I am wondering whether it may not be necessary to speak more emphatically than we have done. I have used all the adjectives that properly go with persuasion but things seem to grow worse instead of better and the representatives of other nations are very much concerned.

Mr. Lansing has suggested it might be worth while to notify Carranza and Obregon that in view of the language which is being employed by Obregon to excite hatred of foreigners, thus greatly increasing the risks, and in view of the interruption of traffic and communication by Carranza, thus further increasing the risks, that we would hold Carranza and Obregon personally responsible for injury that resulted from the methods which they are employing.

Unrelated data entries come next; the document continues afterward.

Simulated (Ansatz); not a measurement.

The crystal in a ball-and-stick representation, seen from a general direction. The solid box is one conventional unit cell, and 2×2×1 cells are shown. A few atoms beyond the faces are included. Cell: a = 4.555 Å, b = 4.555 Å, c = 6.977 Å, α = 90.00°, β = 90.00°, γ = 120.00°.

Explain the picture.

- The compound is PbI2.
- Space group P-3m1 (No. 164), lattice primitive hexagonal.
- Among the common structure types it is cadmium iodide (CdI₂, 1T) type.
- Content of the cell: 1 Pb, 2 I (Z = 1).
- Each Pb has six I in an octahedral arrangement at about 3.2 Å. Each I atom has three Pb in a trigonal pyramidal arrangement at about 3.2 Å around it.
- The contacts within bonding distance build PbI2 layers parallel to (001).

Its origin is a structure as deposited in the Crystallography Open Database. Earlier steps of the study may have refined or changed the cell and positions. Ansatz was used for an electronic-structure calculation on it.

We have no soldiers nearer than Texas and are not in a position to protect Americans and other foreigners from riot, in case Obregon should succeed in stirring up riot—which he promises in advance not to resist—and I am not sure but we may be justified in bringing this pressure to bear upon Carranza.

They are proposing to evacuate, but before doing so they may create a condition there which will result in violence. The fact that the people of Mexico City are ready to welcome Zapata, whom they formerly so greatly feared, or Villa, who was also a terror to them, [Page 529] as a substitute for Carranza and his best general, Obregon—for Obregon seemed to stand highest among those supporting Carranza—this fact contrasts strangely with the predictions and fears expressed by the people of Mexico City before Huerta left.

Will you please let me know whether you have any instructions to give?

With assurances [etc.]

W. J. Bryan
  1. From the Brazilian Minister in Mexico, March 4, 1915, 5 p. m. and 6 p. m. Foreign Relation, 1915, pp. 656 and 657, respectively.